Memories of Somes Bar #2, 1954

Langford’s Store at Somes Bar

 One early spring day in 1954 we, Mom, step-father Gordon and me, drove the three miles down the Salmon River Road to the store. Mom needed to mail a letter and the post office was in the store. We also needed ice for the ice chest. The store was a small building nestled in a nook on the Salmon River Road where the Orleans Road dropped down the bluff to cross the bridge and join the Salmon River Road. We would have arrived from the right.

    As we parked, a young couple with a child were leaving the store, walking across the porch area and down the three steps. That was the first time I saw Jimmy (Margaret Cook) and Norman Goodwin with their daughter, Cheryl. In a few years they were family. Jimmy cared for my two little girls in January 1959 when I had an emergency operation. You could always count on Jimmy. The same can be said today for Cheryl. Family and friends for life.

   The great flood of 1964 took out the bridge in this photo, as well as the store. Brush lives there now. There are commemorative plaques on the river side, telling what was once there. In my memory, this will always be Somes Bar.

   The 1964 flood also washed out the Wooley Creek Bridge just upriver from my old home. When we first arrived at the property at Somes, you could see marks on the cliffs across the Salmon River from the flat where Gordon intended to build the house. A definite line was defined, moss, ferns, and other plants grew above the line , but not below it. Gordon said that was the high-water mark. Once, in a flood, the river had been that high. My young self was amazed, to think the river had been roaring and tearing down the canyon. Now we know, that was nothing compared to Dec 21/22, 1964.
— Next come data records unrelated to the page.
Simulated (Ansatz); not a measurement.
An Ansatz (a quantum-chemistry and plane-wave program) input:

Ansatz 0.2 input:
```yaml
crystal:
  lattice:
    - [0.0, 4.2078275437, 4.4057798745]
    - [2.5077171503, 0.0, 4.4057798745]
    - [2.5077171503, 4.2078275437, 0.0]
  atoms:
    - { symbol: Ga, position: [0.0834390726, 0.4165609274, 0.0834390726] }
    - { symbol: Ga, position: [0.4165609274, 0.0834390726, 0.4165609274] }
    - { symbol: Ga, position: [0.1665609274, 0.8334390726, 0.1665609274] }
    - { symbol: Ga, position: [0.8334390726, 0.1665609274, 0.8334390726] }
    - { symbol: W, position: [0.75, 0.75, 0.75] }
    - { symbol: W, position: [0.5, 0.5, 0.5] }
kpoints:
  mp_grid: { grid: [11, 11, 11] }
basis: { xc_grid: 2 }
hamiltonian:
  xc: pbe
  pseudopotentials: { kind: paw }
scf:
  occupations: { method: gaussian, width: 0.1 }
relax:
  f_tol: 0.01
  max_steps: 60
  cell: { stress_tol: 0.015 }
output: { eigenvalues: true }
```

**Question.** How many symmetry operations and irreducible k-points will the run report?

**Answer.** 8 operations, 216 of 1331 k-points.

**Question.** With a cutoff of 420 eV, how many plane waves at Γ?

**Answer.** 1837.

   The other thing that struck me was at the upriver end of the Wooley Creek Bridge. Looking down river, I could see the remnants of an old trail along the bluff. The urge to get on that trail was strong, but my  stepfather said, “Don’t be silly, it ends after a few yards. Besides, you’ll probably fall in the river trying to get to it.”  So, as alluring as it was, I never got on that old Indian trail. Nevertheless, the urge to walk on it remains in my memory.

   Fern Flat was a few miles upriver from Wooley Creek. It was  a mining claim, held by Ted Muth in the early 1950s. He sold it to my folks. The land was a small flat, above the road. There were springs and ferns all over the slightly sloped hillside, almost like a marsh.  Muth, or someone before him, built a small cabin with a porch. When the Drummonds acquired it, there were radishes growing in a small clearing. Years later, in the late 1980s, I never could find it. Maybe the road changes after the flood mowed over it.  An old timer at the Somes Bar store told me that ‘hippies’ lived there in the sixties.

   Currently, Somes Bar town, i.e., store and post office, is on the corner of State Route 96 and Ishi-Pishi Road over on the Klamath River. It is nearly four miles from the old site on the Salmon River. While it seems strange to me, it is understandable to have it away from the river and safe from floods. Junction Elementary School has always been in that area.  And of course, it is near Kátim’iin and the center of the Karok world.